• World Cup 2018: How the rise of Morocco’s Ayoub el Kaabi could make him the tournament’s mysterious star

    If you want one player you have never heard of to get behind this opening weekend, someone new to believe in, then how about Ayoub el Kaabi, Morocco’s rags to riches No 9

    World Cups used to be exotic, but technology and globalisation have burnt away the veil of mystery over the years. Almost all of the stars of the next four weeks will be already known to viewers at home, and that feels like a loss.

    But if you want one player you have never heard of to get behind this opening weekend, someone new to believe in, then how about Ayoub el Kaabi, Morocco’s rags to riches No 9?

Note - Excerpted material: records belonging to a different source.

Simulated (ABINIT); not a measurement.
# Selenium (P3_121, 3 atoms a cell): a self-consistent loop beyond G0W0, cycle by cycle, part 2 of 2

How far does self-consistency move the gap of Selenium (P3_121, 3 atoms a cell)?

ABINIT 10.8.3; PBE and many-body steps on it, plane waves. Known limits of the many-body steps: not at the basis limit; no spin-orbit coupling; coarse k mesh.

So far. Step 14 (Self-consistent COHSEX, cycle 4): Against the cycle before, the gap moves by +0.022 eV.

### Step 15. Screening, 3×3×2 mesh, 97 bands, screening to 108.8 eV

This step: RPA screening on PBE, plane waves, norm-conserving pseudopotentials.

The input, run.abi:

    Everyone loves Jamie Vardy’s story but Halifax Town and Stocksbridge Park Steels have got nothing on the Casablanca amateur leagues. Four years ago El Kaabi was training as a carpenter, living in the slums of Mediouna on the outskirts of Casablanca. On Friday evening he will be leading the line for his country, against Iran, in the third game of the 2018 World Cup, in the futuristic $1bn bowl in St Petersburg that will eventually host a semi-final.

    What makes El Kaabi so exciting – even before you see him play – is that his story runs counter to the general trend of Herve Renard’s Morocco side. This is a diaspora squad, with 17 of their 23 players, and all of their best ones, born and raised in western Europe. The sons of Moroccan emigrants, they have been coached at the best European academies, established themselves in European leagues and now decided to take their talents back to their family home. Mehdi Benatia leads the contingent from France, Hakim Ziyech the best of the five from Holland.

    El Kaabi can never compete with the sleek precision of Ziyech or the French-born Younes Belhanda. But from his own story he has a rawness, an easy slingy power, that has made him such a dangerous player and a new cult hero at home.

    There are not many routes to the top of the game from the Moroccan lower leagues, even less when your club – in this case Racing Casablanca – sends you further down the pyramid on loan. El Kaabi always wanted to play up front but Racing coaches had looked at his size – he looks like a back-row forward – and tried him at centre-back, left-back or holding midfield instead. It was only when El Kaabi hammered in a few goals in a pre-season tournament two years ago that Racing thought he was worth a try up front.

    Most important of all, though, was the judgement of Jamal Sellami in the stands. Morocco, like all African countries, has two national teams. One for their best players, managed by Renard, playing Iran tomorrow. The other for their players who play club football in the country itself, managed by Sellami, who play in the ‘CHAN’ tournament instead.

    Sellami saw El Kaabi score two penalties against Raja Casablanca and was instantly convinced. “It was the way he scored the penalties that fascinated me, especially against a penalty-saving specialist,” Sellami told France Football. “He had it all, the mastery and the confidence, especially for a left-footer of his size.”

    That was the start. El Kaabi was moved up front for the 2016-17 season, scored 25 goals in 33 teams and won Racing Casablanca promotion to the Moroccan top flight. That earned him a transfer last summer to a bigger team, Renaissance Sportive Berkane.

    More importantly, he was part of Sellami’s squad of Moroccan-based players who would compete for CHAN in January 2018 in their home country. Buoyed by his continued club form, he smashed all records for CHAN goal-scoring, finishing with nine goals, a winners’ medal and the player of the tournament medal. It even attracted the interest of big spending teams from outside Morocco, and a $3m bid from Zamalek in Egypt.

    The big move away from his homeland will come soon enough – Besiktas have been watching him closely for months – but the real prize was a promotion from Sellami’s squad to Renard’s, from the best Moroccans based in Morocco to the best Moroccans anywhere in the game.

    Renard threw El Kaabi in against Uzbekistan on 27 March for his senior international debut. It took him three minutes to score.

    Now he is in the full World Cup squad, one of only two Moroccan-based players to be here in Russia, the other being the third-choice goalkeeper. And he was so dangerous in their final warm-up against Estonia that he is expected to supplant Khalid Boutaib to start on Friday.

    El Kaabi is called un bosseur, a grafter, who will run harder than anyone else to make space for his more talented team-mates. He must be one of the least-coached starting outfield players in the tournament, with one season in the Moroccan second division and one in the top flight to his name.

    But watch him head the ball, or hit a bicycle kick, and you see a 24-year-old who was always meant to be a footballer, if only he could find the path. Now here he is up against Iran, with Portugal and Spain around the corner, loitering behind that veil of mystery like none of his opponents here.